In the wake of a financial crisis that levelled many retirees’ savings and taught the investment industry a severe lesson about the perils of financial engineering, an honest discussion about the risks and merits of derivatives is warranted. Investment Magazine and Tibra Investment Management recently convened a roundtable in which superannuation, investment, tax and legal experts looked beyond the scapegoating of structured finance and asked how derivatives can be used in fund portfolios. SIMON MUMME reports.  

Metaphors and similes are useful in sales pitches. Managers of emerging market equity or bond funds usually say that Brazil, Russia, India and China are “the new growth engines of the global economy”. Their hedge fund counterparts tell investors that the absolute return strategies deliver “equity-like returns with bond-like risk”.

In 2002, investment legend Warren Buffett famously said that the burgeoning trade in complex derivatives made them “financial weapons of mass destruction” that not only imperilled the circles of investment banks trading them but also threatened the global economy at large.

Derivatives based on ill-fated US mortgages gained notoriety as the supposed catalyst of the 2008 financial crisis that plunged the world into recession. They did not cause the crisis, but as Buffett noted, enabled much of the excessive risk-taking at its roots. As banks lost gambles on US mortgagebacked collateralised debt obligations (CDOs) and other securities, derivatives became shorthand for financial “mass destruction”.

Investors soon knew about the potentially severe counterparty, leverage and liquidity risks of derivatives. Superannuation trustees have been scared stiff of the complex securities ever since. This makes work challenging for Chris Briant, CEO of Tibra Investment Management (Tibra), a business spawned from proprietary trading firm Tibra Capital.

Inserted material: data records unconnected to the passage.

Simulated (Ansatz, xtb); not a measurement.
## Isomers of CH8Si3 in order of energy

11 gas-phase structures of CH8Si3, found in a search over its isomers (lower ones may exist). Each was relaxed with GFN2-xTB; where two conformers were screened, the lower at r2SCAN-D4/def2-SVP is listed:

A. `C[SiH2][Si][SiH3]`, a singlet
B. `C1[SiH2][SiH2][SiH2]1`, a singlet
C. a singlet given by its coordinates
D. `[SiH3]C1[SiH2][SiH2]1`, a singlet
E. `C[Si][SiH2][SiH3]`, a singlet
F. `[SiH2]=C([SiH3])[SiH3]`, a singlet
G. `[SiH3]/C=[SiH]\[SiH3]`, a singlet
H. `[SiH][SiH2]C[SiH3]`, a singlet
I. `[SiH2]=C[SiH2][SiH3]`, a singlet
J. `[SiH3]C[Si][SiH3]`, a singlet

This year Tibra launched its first investment product, an Australian equities strategy that, naturally, uses pricing anomalies among equity derivatives to improve returns net of tax. When Briant explains this strategy to prospective clients it soon becomes clear that derivatives, deservedly or not, still have an ugly name.

“One of the first things that CIOs say is, ‘Oh, it contains derivatives and our trustees are terrified of them given what happened during the global financial crisis’,” Briant says. Is their terror justified? Negative returns from equities and unlisted assets, not derivatives, caused the poor performance of super funds during the financial crisis.

For example, the -25 per cent return of the $6 billion MTAA Super balanced option in the 2008-09 financial year was largely attributable to the fall in value of its large unlisted assets portfolio. During this period, the fund lost about $500 million after failing to pay the escalating cost of its currency hedge on international assets as the Australian dollar fell from US$0.96 to US$0.62 in eight weeks.

The currency forward contracts performed as expected: it was MTAA Super’s lack of liquidity that caused the hedging failure. However, in the years leading into the financial crisis, 72 Australian councils, churches and charities were swayed by promises of “equity-like returns with bond-like risk” and invested in CDOs sold by Grange Securities, the domestic arm of the collapsed Lehman Brothers.

They are suing the company – which earned $60 million by selling 51 CDOs between 2003 and 2007 – for $250 million in lost investments. Super trustees’ fears of derivatives are, understandably, not baseless.